They'd need to be building reproducibly[1], which is somewhat difficult to do on iOS thanks to code signing and App Store encryption[2]. Android is definitely closer[3].
When the difference between correct code and a pretty bad bug can be one instruction[1], I'm not sure if "anyone who can read a control flow graph" is going to be able to find implementation flaws (intentional or not).
And how are things any different reading source code? The disassembled binary CFG is either going to branch on greater than or greater or equal, exactly like the source code. If you won't see the bug in the CFG, you won't see the bug in the source.
This is a valid point. Both the source code and the CFG can hide bugs pretty easily.
I would argue that reading source code is much easier, though. For example, if you are auditing code written in a memory-safe language, you don't need to look for memory corruption bugs. You also have an audit trail for all source code changes.
So if they implemented a small extra procedure to copy text and send on a side-channel when a flag was set externally, if such a thing was done then this would be obvious to many people despite it being closed source? Aren't these apps developed modularly?
Or indeed if it were a patch that could be initiated as forced update at will from the server-side, again that would be clear to "people" based on the client side binary?
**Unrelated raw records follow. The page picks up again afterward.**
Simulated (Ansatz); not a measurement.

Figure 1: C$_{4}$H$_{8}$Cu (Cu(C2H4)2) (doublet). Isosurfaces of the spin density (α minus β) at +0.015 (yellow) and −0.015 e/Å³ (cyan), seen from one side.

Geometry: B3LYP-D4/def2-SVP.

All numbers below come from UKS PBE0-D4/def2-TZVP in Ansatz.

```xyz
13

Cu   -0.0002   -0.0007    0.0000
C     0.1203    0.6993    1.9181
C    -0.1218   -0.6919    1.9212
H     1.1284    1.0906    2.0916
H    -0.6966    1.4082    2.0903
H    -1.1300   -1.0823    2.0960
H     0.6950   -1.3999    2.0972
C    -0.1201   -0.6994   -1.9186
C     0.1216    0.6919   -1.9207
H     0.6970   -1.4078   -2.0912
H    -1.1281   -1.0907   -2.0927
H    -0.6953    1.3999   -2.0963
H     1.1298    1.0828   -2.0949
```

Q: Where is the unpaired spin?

These are the ways I imagine I'd snoop on supposed end-to-end encrypted communication channels; there's probably something much cleverer, but again, we're saying that can be detected easily?
Genuine questions, not a programmer, not familiar with the state-of-the-art of reading machine code/interpreting network traffic, nor indeed with which watchdogs are guarding against abuse by the TLAs.
I was thinking something like using the SMS channel which, IIUC, was originally for carrying solely control information and ergo is a side-channel; more in the telecoms sense than the crypto sense. Yes, perhaps "covert channel" would be better.
Do you have any response to the substantive point or just quibbles on the semantics.
The bigger point he's making is that your comment "Anyone who can read a control flow graph" can be taken to mean everything is fine here when it's really not.
Its not hard to imagine how WA could be compromised without anyone knowing for many years.
A couple of concrete names from this "plenty" would be a good start...
That is, those who read WhatsApp disassembly and did thourough enough review to warrant with sufficient confidence not raising any flags. It would also help to know which specific build the were looking at.
They didn't for vast majority of problems in open or closed source software. It was black hats or security researchers digging around with intent to use, sell, or fix it. A tiny, tiny subset of people who can code in or read assembly.
What you and other assembly verification supporters are proposing is an assembly version of the many eyeballs hypothesis. The idea that many people that are qualified could see it means they thoroughly analyzed it in a way that implied actual security results. I see little to no evidence of that. Actually, I see the opposite where malware hits binary systems in many ways that were easily preventable at source or assembly. That assumption means I don't trust the claim that assembly being verifiable means that it was likely verified. More like stockpiled into a 0-day collection.
You also can't trust something to be correct, reliable, and secure with assembly or binary alone. If you could, high-assurance field would be all over that. Instead, the evidence indicated the source... esp if requirements were encoded as formal policy... had more information to work with to analyze potential compromises and information leaks. A lot gets lost in producing assembly. So, they instead analyze source for correctness in all states of execution for various properties then verify that assembly does same thing with some proof supplied to evaluators and/or customers. Much more trustworthy. Also almost non-existent for proprietary or FOSS software.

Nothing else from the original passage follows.